Why Liturgy Comes First

Throughout his long and storied career as a theologian, Pope Benedict XVI has displayed an overarching concern with liturgical matters.

In the preface to the just-released first volume of “The Complete Works of Joseph Ratzinger,” a 16-volume series being produced by the German publisher Herder, the theologian-pope explains why he believes liturgy warrants pride of place in the intellectual life of the Church.

Benedict notes in the preface that some see it as merely an accident of fate that the Second Vatican Council’s first document was Sacrosanctum Concilium, the Church’s Constitution on the Sacred Liturgy.

A meaningless coincidence? Hardly, says the Pope.

“What seems to be a coincidence at first glance turns out to be, after looking at the hierarchy of themes and tasks of the Church, intrinsically the most just thing as well,” the Holy Father writes in the preface, as translated by Sandro Magister’s Chiesa website. “By beginning with the theme of ‘liturgy,’ the primacy of God, the priority of the ‘God’ theme, was unequivocally brought to light. The first word of the first chapter in the constitution is ‘God.’ When the focus is not on God, everything else loses its orientation.”

According to Benedict, liturgy addresses “the fundamental question of the man who begins to understand himself in the correct way: how should I encounter God? So learning the right way of adoration — of orthodoxy — is what is given to us above all by the faith.”

And consideration of this fundamental question — how to encounter God — has been the framework for all of Benedict’s theological investigations.

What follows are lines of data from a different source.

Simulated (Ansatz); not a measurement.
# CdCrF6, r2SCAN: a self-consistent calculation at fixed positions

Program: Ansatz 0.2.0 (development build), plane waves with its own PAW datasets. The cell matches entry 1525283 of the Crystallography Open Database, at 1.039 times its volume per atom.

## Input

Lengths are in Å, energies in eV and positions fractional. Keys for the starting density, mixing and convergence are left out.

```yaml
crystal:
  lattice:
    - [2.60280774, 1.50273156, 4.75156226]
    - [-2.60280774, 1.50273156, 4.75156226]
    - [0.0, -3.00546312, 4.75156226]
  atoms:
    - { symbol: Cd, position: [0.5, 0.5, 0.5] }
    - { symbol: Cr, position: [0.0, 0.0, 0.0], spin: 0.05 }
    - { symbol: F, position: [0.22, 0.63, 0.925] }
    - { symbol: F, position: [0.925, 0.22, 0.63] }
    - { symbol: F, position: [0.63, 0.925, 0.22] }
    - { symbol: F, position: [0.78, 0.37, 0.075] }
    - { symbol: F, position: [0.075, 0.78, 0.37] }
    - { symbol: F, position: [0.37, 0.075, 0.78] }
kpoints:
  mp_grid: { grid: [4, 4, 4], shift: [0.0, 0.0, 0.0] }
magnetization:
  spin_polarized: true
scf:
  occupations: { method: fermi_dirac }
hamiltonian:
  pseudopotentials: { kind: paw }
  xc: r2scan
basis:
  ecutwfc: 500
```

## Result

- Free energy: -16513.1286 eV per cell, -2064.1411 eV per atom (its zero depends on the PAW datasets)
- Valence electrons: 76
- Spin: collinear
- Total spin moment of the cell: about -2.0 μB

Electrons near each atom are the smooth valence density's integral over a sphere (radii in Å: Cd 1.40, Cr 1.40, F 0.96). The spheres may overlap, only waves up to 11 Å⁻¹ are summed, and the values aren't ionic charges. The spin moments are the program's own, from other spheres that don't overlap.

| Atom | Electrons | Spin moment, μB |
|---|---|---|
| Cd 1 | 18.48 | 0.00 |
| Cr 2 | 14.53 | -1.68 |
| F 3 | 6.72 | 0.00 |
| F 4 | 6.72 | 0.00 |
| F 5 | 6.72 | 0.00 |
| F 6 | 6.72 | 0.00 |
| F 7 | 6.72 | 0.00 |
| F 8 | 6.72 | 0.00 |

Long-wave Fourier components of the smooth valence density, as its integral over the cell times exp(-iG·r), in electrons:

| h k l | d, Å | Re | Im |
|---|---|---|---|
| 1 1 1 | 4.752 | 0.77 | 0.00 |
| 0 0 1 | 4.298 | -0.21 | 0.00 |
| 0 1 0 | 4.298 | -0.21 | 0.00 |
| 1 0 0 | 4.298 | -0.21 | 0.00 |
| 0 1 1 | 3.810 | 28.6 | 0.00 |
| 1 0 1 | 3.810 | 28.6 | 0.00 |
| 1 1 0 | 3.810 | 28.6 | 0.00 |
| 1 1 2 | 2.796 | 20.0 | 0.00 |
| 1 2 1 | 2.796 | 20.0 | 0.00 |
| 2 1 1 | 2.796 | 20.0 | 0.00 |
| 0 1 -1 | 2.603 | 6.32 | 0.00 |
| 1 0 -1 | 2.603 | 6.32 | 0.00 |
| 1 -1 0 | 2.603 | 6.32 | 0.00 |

“When I decided, after some hesitation, to accept the project of an edition of all of my works, it was immediately clear to me that the order of priorities at the Council also needed to be applied to it, and that therefore the first volume to be published had to be the one containing my writings on the liturgy,” he says. “Ever since my childhood, the Church’s liturgy has been the central activity of my life, and it also became, under the theological instruction of masters like Schmaus, Söhngen, Pascher, and Guardini, the center of my theological work. I chose fundamental theology as my specific topic, because I wanted above all to go to the heart of the question: why do we believe? But right from the beginning, this question included the other one about the proper response to God, and therefore also the question about the divine service.”

Continues the Pope, “It is on this basis that my work on the liturgy must be understood. I was not interested in the specific problems of liturgical study, but in the anchoring of the liturgy in the fundamental act of our faith, and therefore also its place in our entire human existence.”